Curious Christian

Reflections on culture, nature, and spirituality from a Christian perspective

Icons and Interpretation

You may recall I mentioned earlier that I had a preference for scenes over figures and symbols when it comes to Christian iconography?

I should come clean here and clue you in that in this I am partially influenced by … wait for it … uber-liberal and Jesus Seminar scholar John Dominic Crossan. What? Sounds out of character? Well I always like to give credit where it is due and while I disagree with him on many things this is one area where I am in broad sympathy. In The Essential Jesus: Original Sayings and Earliest Images he writes:


Imagine early Christian art under three rather general categories: signs, figures and [scenes]. Signs are such items as the lamb, anchor, vase, dove, dolphin, leaf, ship, olive branch, vine, grape, trident, and so on. Figures are such human images as the shepherd, especially the youthful male shepherd standing with the ram on his shoulders, or the fisherman with pole and line, or the veiled woman praying with upstretched hands, or the philosopher standing with closed scroll in hand or seated reading from an opened one. Scenes are especially those biblical ones whose presence renders the object most securely Christian and that certify as definitely Christian any more neutral signs, figures or scenes that accompany them. Compare for example, Plates 1 and 2.

Shepherd_sarcophagus_rome
Those three figures on Plate 1 depict Philosophy with opened scroll, Piety with upraised arms, and Humanity with shouldered ram. Those figures alone make it only proto-Christian, that is, susceptible of either pagan or Christian usage and interpretation.

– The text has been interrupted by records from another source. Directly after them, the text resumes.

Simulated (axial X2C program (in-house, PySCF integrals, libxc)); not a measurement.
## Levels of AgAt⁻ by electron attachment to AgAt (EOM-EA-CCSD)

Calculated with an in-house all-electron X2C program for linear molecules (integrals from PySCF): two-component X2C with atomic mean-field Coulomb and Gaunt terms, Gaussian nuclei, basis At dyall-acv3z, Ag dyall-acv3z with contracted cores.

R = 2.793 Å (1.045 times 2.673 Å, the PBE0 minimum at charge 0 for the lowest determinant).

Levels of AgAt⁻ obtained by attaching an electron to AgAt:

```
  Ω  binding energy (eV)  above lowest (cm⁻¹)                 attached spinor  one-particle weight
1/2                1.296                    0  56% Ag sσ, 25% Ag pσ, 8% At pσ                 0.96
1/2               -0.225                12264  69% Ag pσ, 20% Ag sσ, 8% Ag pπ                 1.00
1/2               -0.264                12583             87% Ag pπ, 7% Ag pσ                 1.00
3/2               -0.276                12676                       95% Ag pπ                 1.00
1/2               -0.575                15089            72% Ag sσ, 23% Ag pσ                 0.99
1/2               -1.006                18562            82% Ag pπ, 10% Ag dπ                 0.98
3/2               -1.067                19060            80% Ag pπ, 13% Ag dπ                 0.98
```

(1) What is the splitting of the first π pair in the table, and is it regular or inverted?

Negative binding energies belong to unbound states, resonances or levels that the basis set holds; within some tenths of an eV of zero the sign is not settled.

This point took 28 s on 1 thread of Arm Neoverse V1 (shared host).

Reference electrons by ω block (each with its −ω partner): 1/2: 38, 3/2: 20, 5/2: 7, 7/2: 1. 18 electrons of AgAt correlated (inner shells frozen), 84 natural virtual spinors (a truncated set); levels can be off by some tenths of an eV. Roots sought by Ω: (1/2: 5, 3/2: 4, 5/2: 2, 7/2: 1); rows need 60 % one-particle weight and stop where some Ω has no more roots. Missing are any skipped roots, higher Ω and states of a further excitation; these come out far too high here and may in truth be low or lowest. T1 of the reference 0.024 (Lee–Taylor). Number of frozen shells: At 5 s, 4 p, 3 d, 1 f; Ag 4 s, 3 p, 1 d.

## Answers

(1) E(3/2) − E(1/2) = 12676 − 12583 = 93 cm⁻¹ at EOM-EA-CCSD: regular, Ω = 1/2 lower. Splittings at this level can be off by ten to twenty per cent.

Sta_maria_antiqua_sarcoph_m
But look at those same three figures on Plate 2. That sarcophagus, from the same period [250-275AD], is most assuredly and exclusively Christian, with a full Jonah cycle to the left and a baptism of Jesus to the right.

In short, scenes take you more directly and more surely to the essential stories than figures or symbols. With scenes, the gap between word and image is thinnest. That is not to say I am against the use of figures or symbols, just that where they are used more care needs to be taken to give them a context, because they are so much easier to decontextualize. Hopefully my emerging church friends can join the dots for themselves as to what implications this has for alternate worship events which feature the appropriation of ancient icons.